I derive great enjoyment from reading the blogs, comments and tweets about whether or not Big Data will replace the Data Warehouse. But as with most predictions, I believe there is a half-truth hidden therein… The momentum around Big Data is forcing organizations to re-evaluate their investments in data management and there can be no doubt that many Data Warehouses haven’t delivered close to their anticipated ROI. On the other hand, Big Data technologies are still at the early stage of the adoption curve and most organizations are not “betting the bank” on them yet.
That said, with the investment in Big Data technologies, the lines between these technologies and the traditional databases (or more specifically the data warehouse tools) will continue to blur (with the migration to the cloud only helping accelerate this shift). However, the underlying principles on which the two technologies are based are different, therefore so will the derivative technologies be (at least in the near term).
So, how does this impact the fate of the Data Warehouse? To address the question we have to consider the different underlying information requirements as well as the prevailing culture in the average enterprise. Recently, we’ve started to think more about the notion of the “half-life” of data and the different classes of analysis that enable decision making. Think about these two classes of analysis; “insight discovery” versus “operational intelligence”. They are fundamentally different than the traditional “classes of end-user access” approach to BI.
I’ve had the pleasure of being involved in many Data Warehouse projects that have made breakthrough findings (discovered insights). Retailers benefit from discovered insights on inverse price elasticity while insights on negative margin high volume products help CPG companies better set pricing and promotion strategies. Telecom companies rely on data warehouse-aggregated information and analytics to discover redundant high cost circuits and Insurers to help curb inefficient reserve management. In all these cases the business returns were quantifiable and in the millions. Once the “insight” was discovered, corrective action was taken and the need shifted from discovery to the operational execution and monitoring (operational intelligence) of the “new normal”.
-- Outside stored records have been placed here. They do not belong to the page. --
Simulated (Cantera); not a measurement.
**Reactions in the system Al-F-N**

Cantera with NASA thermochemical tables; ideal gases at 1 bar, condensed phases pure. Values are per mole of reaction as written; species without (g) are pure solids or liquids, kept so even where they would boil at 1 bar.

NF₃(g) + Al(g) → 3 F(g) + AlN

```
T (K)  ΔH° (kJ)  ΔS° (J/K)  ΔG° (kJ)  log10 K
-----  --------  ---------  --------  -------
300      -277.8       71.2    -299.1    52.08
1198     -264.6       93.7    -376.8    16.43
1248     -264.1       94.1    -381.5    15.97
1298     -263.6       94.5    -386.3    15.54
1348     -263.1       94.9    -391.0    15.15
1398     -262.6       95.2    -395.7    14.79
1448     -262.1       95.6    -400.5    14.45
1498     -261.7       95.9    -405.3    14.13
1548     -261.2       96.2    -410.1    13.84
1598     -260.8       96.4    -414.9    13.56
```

In all these cases, the critical ingredients were the data, the business knowledge and the IT skills to crunch the data (brought together in a collaborative and agile way). The Big Data technologies enable a whole new class of insight discovery, against data we’ve either not had access to before (new sensors, social media etc…) or not had the tools to efficiently process such as high volume time-series analysis or cluster analysis on a traditional RDBMS. But, the technology is only one of the 3 ingredients; we need the data and the business knowledge to develop the insights.
What’s especially interesting to me about the Big Data movement is who’s investing in it. By and large it’s not IT; it’s the business in search of insights or discoveries on which they can capitalize. That’s creating a tension (similar and related to the “Self-service BI” trend) with the IT managed DW and BI competency center. But in truth those in IT haven’t had the right tools and process to establish a collaborative, agile, working model with their business sponsors.
In a 2012 survey we’ve run of 542 practitioners and managers 430 (83%) of all respondents confirm that they “can’t keep up with the business requests for new or updated information requirements…” In the same survey, a third of the respondents reported employing more than 20 people to support their data warehouse and 47% spent more than $1.5 million a year to operate their data warehouse.
It’s little wonder the business is looking to other technologies to develop insights! So yes, I do believe that the emergence of Big Data into the business mainstream changes both the conversation around and ultimately the position of a traditional data warehouse. But the change won’t be one or the other; it will rather be a shift in focus to make the data warehouse more agile, responsive to business needs and more efficient to build and operate!